Israel Needs Breaking the Silence

Instead of finding real solutions to terror attacks, Israel's government has embraced a nasty strategy of wild incitement against a human rights organization.

Former Breaking the Silence Executive Director Yuli Novak.
Moti Milrod

Breaking the Silence has become the biggest threat to Israel’s security, at least according to a Channel 2 investigative report last week. The report presented alleged “evidence” showing the NGO’s activists trying to obtain sensitive military information from a right-wing activist posing as a former soldier.

The “exposé” – which, it transpired, was made by the rightist NGO Ad Kan – made it to Immigrant Absorption Minister Zeev Elkin, who said he was “seriously concerned that Breaking the Silence is being used for espionage.” Defense Minister Moshe Ya’alon hastened to order a probe into the incident and, on his Facebook page, Prime Minister Benjamin Netanyahu stated that Breaking the Silence “crossed another red line” and “security officials were looking into the matter.”

Of course, Yair Lapid (Yesh Atid) took advantage of the opportunity to portray himself as a rightist, body and soul. “The NGO is undermining the State of Israel and causing it great damage internally and externally,” he announced. “While Israel is struggling against a wave of terror, Breaking the Silence is taking information and using it against the state. Israel must do everything to protect its soldiers – this organization has no right to exist in a state that is fighting terror daily for its people’s safety,” he said.

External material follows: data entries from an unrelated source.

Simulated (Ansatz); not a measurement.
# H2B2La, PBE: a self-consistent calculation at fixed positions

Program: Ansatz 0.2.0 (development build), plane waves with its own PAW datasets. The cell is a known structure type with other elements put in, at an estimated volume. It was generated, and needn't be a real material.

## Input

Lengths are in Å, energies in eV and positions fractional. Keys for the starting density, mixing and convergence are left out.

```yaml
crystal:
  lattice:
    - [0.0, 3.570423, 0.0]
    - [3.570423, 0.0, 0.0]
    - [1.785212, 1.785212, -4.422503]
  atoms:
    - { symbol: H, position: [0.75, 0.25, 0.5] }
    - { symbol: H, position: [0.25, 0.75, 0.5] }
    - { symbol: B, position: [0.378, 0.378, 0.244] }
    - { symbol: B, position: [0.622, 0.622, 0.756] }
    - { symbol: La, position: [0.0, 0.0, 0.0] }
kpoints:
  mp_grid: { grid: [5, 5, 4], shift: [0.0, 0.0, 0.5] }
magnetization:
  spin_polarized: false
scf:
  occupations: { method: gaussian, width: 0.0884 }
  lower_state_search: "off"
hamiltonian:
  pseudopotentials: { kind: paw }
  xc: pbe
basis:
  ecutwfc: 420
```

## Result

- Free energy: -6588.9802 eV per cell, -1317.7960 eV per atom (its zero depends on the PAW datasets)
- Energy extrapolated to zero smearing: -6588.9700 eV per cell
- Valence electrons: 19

All that remains, it seems, is to demand that the cabinet declare Breaking the Silence a terror organization, arrest its members and put on trial the treacherous soldiers who passed on information about the Israel Defense Forces’ crimes in the territories. Then we will have to congratulate Channel 2 for its journalistic achievement, saving Israel from its destroyers, as it previously did with the program “Uvda,” which exposed another “enemy of the state,” left-wing activist Ezra Nawi.

This will apparently solve all the security problems that Israelis are suffering from, and for which the government has yet to devise a solution – the recent terror wave, the intifadas, military operations and other ills deriving from the prolonged occupation.

It is regrettable that instead of leading and finding real solutions to terror, the government is applying a nasty strategy of wild incitement against a human rights organization. All this is taking place in a state that boasts of its democracy and compares itself favorably to the region’s other nations.

Breaking the Silence is a vital, critical organization, whose goal is to cleanse the IDF of its soldiers’ illegal acts – abusing and harassing Palestinians, and interpreting orders in a violent way. The NGO’s objective and insistent activity against the occupation are not acts of treason. In fact, a democracy should be proud of this organization’s existence, give it full backing and stop the populist witch hunt carried out against it.

The government and right-wingers must stop their violent attempts to silence Breaking the Silence, and their repeated use of the NGO as a political scapegoat.